Casting aside the issue of the usurping 14th Amendment and the overwhelming importance of the various American state constitutions, Badnarik’s steadfast apologetics regarding the Second Article in Amendment to the federal Constitution is very reminiscent of Clarissa Olson’s statements to Win Bear in The Probability Broach. Badnarik goes to make a technological comparison:
“Guns are like the brakes on a car. They are both deterrents because they both provide resistance. Brakes are a deterrent to unwanted speed because they apply resistance to the rotors. Guns are a deterrent to crime because they provide resistance to criminals. If your car is going too fast, it is not rational to remove the brakes. If violent crime is increasing, it is not rational to remove all the guns, even if you could. The answer in both cases is to apply more resistance!”

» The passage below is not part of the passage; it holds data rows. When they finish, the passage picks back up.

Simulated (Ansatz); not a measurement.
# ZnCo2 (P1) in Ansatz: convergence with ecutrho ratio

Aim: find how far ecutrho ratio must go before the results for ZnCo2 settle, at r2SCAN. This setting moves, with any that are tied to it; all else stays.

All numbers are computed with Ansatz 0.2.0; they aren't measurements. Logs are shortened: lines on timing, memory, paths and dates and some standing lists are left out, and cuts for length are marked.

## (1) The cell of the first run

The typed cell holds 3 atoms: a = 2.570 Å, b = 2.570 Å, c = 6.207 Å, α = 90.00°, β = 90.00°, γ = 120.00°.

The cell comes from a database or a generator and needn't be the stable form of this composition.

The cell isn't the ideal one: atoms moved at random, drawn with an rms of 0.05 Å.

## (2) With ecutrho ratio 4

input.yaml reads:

What a wonderfully vernacular defense of gun ownership! If only more brave men took self-defense seriously, then we’d be drastically more freer than we are today, simply because the government would know for a fact that the spirit of resistance was genuinely being exercised by the people (just don’t tell those pacifists in Keene, lest you be labeled as a “violence advocate,” much like how the Southern Poverty Law Center pigeon-holes libertarians and constitutionalists alike as “domestic extremists”).
So, what does Badnarik advise his readers to actually do, though? He first says:
“When people ask me what they can do to help in the fight for liberty, my first response is to recommend that they memorize the Bill of Rights. That is to say, you should be able to recite them all, word for word, without looking at your notes. That is the first step in gaining a real understanding of them. If you don’t understand your rights, how will you notice when some bureaucrat begins to violate them?”
Okay, not too bad thus far, but does he suggest anything more solid that simply rote memorization? He further says:
“I am not advocating that you do anything in particular, however I hope that you will begin to do something. We the People have rights. We also have the responsibility of protecting those rights. Here are some suggestions for activism to get you started. I’m sure that a brief search on the Internet will uncover several other opportunities for you to express yourself. Get involved. Do it now.”
Well, there you go…you must become an “activist,” because that by itself is more important than the list he proceeds to give. Having answered that question necessarily begs another, which is, what specifically does he recommend his audience to do? Reading a whole shitload of books is what he considers rather important; being a pro bono book reviewer myself, I can’t quite disagree with him and expect my integrity to remain intact, but I will list for you some of the books Badnarik recommends that I’ve already reviewed; namely, The Federalist Papers, The Anti-Federalist Papers, The Global Sovereign’s Handbook, The Creature from Jekyll Island, Our Enemy, the State, and The Discovery of Freedom. Obviously, if you have read these reviews of mine you will see a pattern in them, more often than not, telling you that I think a particular book was not only completely unhelpful in terms of securing my Liberties, but often analytically incorrect (although to be fair, some of these were truly a delight for me to learn from, particularly in terms of analytically understanding the federal Constitution, such as those published letters to the editor written during the 1780s).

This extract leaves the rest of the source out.